The Korea AeroSpace Administration and the Korea Astronomy and Space Science Institute (KASI) said on the 29th that K-RadCube, a Korean cubesat to be mounted on NASA's crewed lunar exploration project "Artemis II," has completed ground preparations. The satellite is scheduled to launch between February and April at Kennedy Space Center in Florida, U.S.
Artemis II is a test flight mission of NASA's heavy rocket, the Space Launch System (SLS), and the crewed spacecraft Orion, planned as a crewed test flight in which four astronauts will conduct a close flyby of the moon and return. K-RadCube will be launched together aboard a structure that connects the Orion spacecraft and the rocket.

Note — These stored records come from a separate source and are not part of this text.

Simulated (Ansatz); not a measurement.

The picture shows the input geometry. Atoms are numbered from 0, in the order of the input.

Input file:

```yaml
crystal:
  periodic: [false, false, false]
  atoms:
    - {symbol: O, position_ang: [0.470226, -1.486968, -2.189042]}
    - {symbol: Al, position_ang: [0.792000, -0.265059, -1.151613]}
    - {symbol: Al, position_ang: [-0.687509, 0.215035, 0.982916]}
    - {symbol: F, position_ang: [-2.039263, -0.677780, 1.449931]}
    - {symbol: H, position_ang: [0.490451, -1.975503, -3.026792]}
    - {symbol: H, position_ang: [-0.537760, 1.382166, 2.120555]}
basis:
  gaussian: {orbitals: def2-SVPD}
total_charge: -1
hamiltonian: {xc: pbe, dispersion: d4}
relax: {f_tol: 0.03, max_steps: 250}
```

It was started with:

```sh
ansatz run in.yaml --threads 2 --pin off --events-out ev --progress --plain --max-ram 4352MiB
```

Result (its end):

K-RadCube's mission is to measure space radiation by altitude in the Van Allen radiation belts that form around Earth. The Van Allen belts are radiation zones encircling Earth in a doughnut shape and are a region that crewed deep-space probes must pass through. The observations obtained this time will be used to analyze how radiation could affect astronauts in the segment traveling from Earth to the moon. The observation data will be released worldwide six months after launch.
An experiment to assess the impact on semiconductors in a space radiation environment will also be conducted. The test subjects are Samsung Electronics' next-generation semiconductor multi-chip module and SK hynix's semiconductor memory chip. The research team said, "To see when and in what intensity of radiation environment damage or errors appear in semiconductors exposed to radiation, we plan to align radiation dose measurement data with semiconductor events by time and conduct a comprehensive analysis."
After launch, K-RadCube will conduct initial communications with overseas ground stations and then begin gradually changing its orbit with a small engine under control commands. After setting the perigee (the point closest to Earth) altitude to 150 km with respect to Earth in the initial orbit, it will be raised to about 200 km in the next step to settle into the target orbit.
Kang Kyung-in, head of space science exploration at the Korea AeroSpace Administration, said, "We expect K-RadCube to be deployed about 5 hours and 7 minutes after launch," and added, "We are preparing procedures to first receive a signal indicating the satellite's survival within about 20 minutes immediately after deployment." The first communication attempt will take place within two hours after deployment, and it is expected that by 6–7 hours after launch, it will be possible to some extent to confirm whether the satellite is operating normally.
The project was pursued as a follow-up implementation under the Korea-U.S. implementation arrangement (IA) signed in May last year. KASI is responsible for satellite and radiation measurement instrument development, flight certification, operations data management, and post-mission disposal procedures. Nara Space Technology will manufacture the satellite, and KT SAT will handle satellite operations. NASA will oversee launch-related technical support, including integration and launch of K-RadCube.
The Korea AeroSpace Administration and KASI said K-RadCube must meet more demanding conditions than a typical low-Earth-orbit satellite. It must satisfy safety standards applied to crewed flights and withstand the strong vibration environment of the SLS launch vehicle. After launch, it must also quickly secure communications and perform precise orbital maneuvers in the extreme environment of a highly elliptical orbit with an altitude of up to 70,000 km (an elongated orbit with a large difference between the closest and farthest points from Earth).
Park Jae-pil, CEO of Nara Space, said, "We passed three intensive reviews under NASA's crewed flight safety standards, and procedures not required for typical cubesats—such as battery safety standards, thermal runaway tests, hazard controls, and destructive testing—were also applied."
According to the Korea AeroSpace Administration, because K-RadCube must repeatedly pass through the radiation belts in a highly elliptical orbit, components could be damaged, so the minimum mission period is planned at about two weeks. Considering an orbital period of 24–25 hours, 14–15 repeated observations are possible over two weeks. However, the survival period may vary because the radiation environment can fluctuate significantly depending on solar activity.
Yoon Young-bin, administrator of the Korea AeroSpace Administration, said, "K-RadCube will serve as a case to internationally assess Korea's capabilities in deep-space cubesat development and operations and the safety and reliability technologies applicable to crewed space exploration missions."